SONGS I LOVE: “16 Candles”

Danielle DaxBack in high school, I was the pretentious twit that had to be “this much more alternative than you”. Remember the first time you heard The Pixies? I was already “done” with them by then. The Replacements? Please – I was into them years ago. The Residents? Yep – been there, done that! Mission of Burma? I’ve already taken my MoB albums back to the store, to trade them in for the “latest and greatest”… except for that one album with the guy wearing the WREK t-shirt on the back – that’s kind of cool.

At any rate, being the “most alternative guy you know” was my badge of “cool” I suppose, pointless though it all was. To keep myself on the cutting edge, I buried myself in a gigantic pile of imported or obscure music magazines, like Melody Maker, NME, Option, and Trouser Press, to name but a few. One of the positives of this was that it really did keep me on the edge for several years. One of the downsides was that magazines don’t actually play music. Before the Internet, you could read about a band in a magazine, and if you wanted to actually hear them, you paid $15 for the LP or CD. Picking a new band using the printed word works well much of the time, but sometimes I’d shell out $18 for an import LP that I really didn’t like.

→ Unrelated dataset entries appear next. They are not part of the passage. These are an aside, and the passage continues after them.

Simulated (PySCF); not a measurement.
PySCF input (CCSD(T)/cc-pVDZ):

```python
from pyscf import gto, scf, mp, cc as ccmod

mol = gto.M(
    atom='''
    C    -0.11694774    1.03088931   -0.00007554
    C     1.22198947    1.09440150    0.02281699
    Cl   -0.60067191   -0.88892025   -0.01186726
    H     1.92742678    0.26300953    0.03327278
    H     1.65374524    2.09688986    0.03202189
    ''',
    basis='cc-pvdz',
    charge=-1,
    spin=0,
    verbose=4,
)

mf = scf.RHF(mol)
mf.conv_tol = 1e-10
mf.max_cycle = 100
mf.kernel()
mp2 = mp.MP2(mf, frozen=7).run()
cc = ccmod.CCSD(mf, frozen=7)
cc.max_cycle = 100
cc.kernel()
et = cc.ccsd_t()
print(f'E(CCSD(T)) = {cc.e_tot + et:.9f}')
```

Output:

Such was the case with Danielle Dax. Her 1987 album Inky Bloaters came highly recommended from several indie mags, so I shelled out the $21 for the import CD… only to hate it. But it’s not a “New York Yankees” kind of hate. It’s more of a “Vegemite hate”, in that I’ll still go back to it every so often and think “oh, it couldn’t possibly have been that bad…”. But after ten minutes with Danielle Dax (or biting in to a thick layer of Vegemite on toast), it just wasn’t meant to be… until now.

I stumbled across this song from Blast The Human Flower, her only major label recording. It’s the last song on the disc, and probably a throw-away track… but it’s somehow cool. Have a listen:

[audio:16_candles.mp3]

One Reply to “SONGS I LOVE: “16 Candles””

  1. This is probably the best track off “Blast the…”, although “Jehovah’s Precious Stone” isn’t half-bad either. However, IMHO, that album seems her least inspired work – too commercial, perhaps overly-influenced by the BigWig’s at Sire Records to be toned down for greater acceptance by the buying public. Meanwhile, her earlier body of work is incredible. Her second album, “Jesus Egg that Wept”, from the mid-80’s, was glued to my turntable during my college years, and she’s still got a cult following, despite having retired from music some time ago. Actually, I read last year she’d been rather seriously ill, but was slowly recovering.